Making Our Children Safer ...One Child At A Time

We’re more than just a fundraiser, we bring healing and hope to families of missing children far beyond New York State.

The Ride for Missing Children-Central New York, a one-day, 100 mile bike ride, will embark on it’s 16th journey on Friday, May 18th. What started as a small group of bicyclists that hoped to raise awareness for the plight of one missing child has grown into the biggest annual fundraiser for The National Center For Missing & Exploited Children – New York/Mohawk Valley Office (NCMEC-NY/MV).

NCMEC-NY/MV facilitates targeted distribution of printed posters of missing children to aid in their search and recovery, and promotes awareness and education to prevent child abduction and sexual exploitation.

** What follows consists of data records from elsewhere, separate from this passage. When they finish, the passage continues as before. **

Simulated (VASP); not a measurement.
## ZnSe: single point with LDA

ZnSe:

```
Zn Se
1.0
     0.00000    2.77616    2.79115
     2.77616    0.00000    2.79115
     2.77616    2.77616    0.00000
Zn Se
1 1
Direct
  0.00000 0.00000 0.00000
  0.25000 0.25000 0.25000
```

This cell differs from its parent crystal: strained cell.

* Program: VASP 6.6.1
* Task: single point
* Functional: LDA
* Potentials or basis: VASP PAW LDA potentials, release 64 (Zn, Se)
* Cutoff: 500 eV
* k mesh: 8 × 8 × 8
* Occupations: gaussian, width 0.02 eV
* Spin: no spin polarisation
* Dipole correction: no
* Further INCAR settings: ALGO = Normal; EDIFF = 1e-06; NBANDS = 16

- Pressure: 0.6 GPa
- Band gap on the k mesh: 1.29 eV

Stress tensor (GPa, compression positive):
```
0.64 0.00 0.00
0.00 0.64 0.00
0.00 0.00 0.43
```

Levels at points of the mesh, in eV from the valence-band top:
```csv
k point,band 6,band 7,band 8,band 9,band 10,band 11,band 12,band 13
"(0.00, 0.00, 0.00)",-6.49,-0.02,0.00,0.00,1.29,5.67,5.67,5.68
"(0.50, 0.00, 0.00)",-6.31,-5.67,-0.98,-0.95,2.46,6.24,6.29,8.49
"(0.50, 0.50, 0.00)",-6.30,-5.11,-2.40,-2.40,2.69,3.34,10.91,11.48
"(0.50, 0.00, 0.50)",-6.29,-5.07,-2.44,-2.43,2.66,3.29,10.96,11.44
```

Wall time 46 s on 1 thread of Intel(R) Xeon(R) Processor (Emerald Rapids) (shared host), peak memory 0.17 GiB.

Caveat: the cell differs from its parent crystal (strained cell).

NCMEC-NY/MV is proud to announce that since it’s inception September 15, 1995, through December 31, 2011 they have distributed 7,584,988 posters of 7,167 missing children, and 5,122 of them are now listed as “successfully recovered”. These numbers are specifically for the MV satellite office; nationally the numbers are even greater.

Much of the needed funding it takes to run this Center comes from the annual Ride for Missing Children-CNY. In order to participate in The Ride, Riders must raise a minimum of $500. This money goes directly to the Center to support their missing child poster distribution and community education.

The Center estimates that it costs $0.25 per poster, so every dollar raised equals four more posters or chances to bring a missing child home. Last year’s Ride raised the equivalent of 1,544,936 posters of missing children, a record amount. There were also additional community donations, and grants from First Source Federal Credit Union that came as their Corporate Luminary Sponsorship for The Ride. The grants aided in the purchase of needed equipment for the Center as some they were running on was very outdated. The new equipment cut response time of getting posters out from 6-10 days down to a matter of hours. The Center is now even more instrumental aiding in emergency situations and cases.

To get ready for the approximate 100-mile bike ride, preparations and training happen year round. There are monthly meetings for Riders and Volunteers to understand the importance of the Ride, obtain the right cycling apparel, learn how to prepare both mentally and physically, as well as garner fundraising tips.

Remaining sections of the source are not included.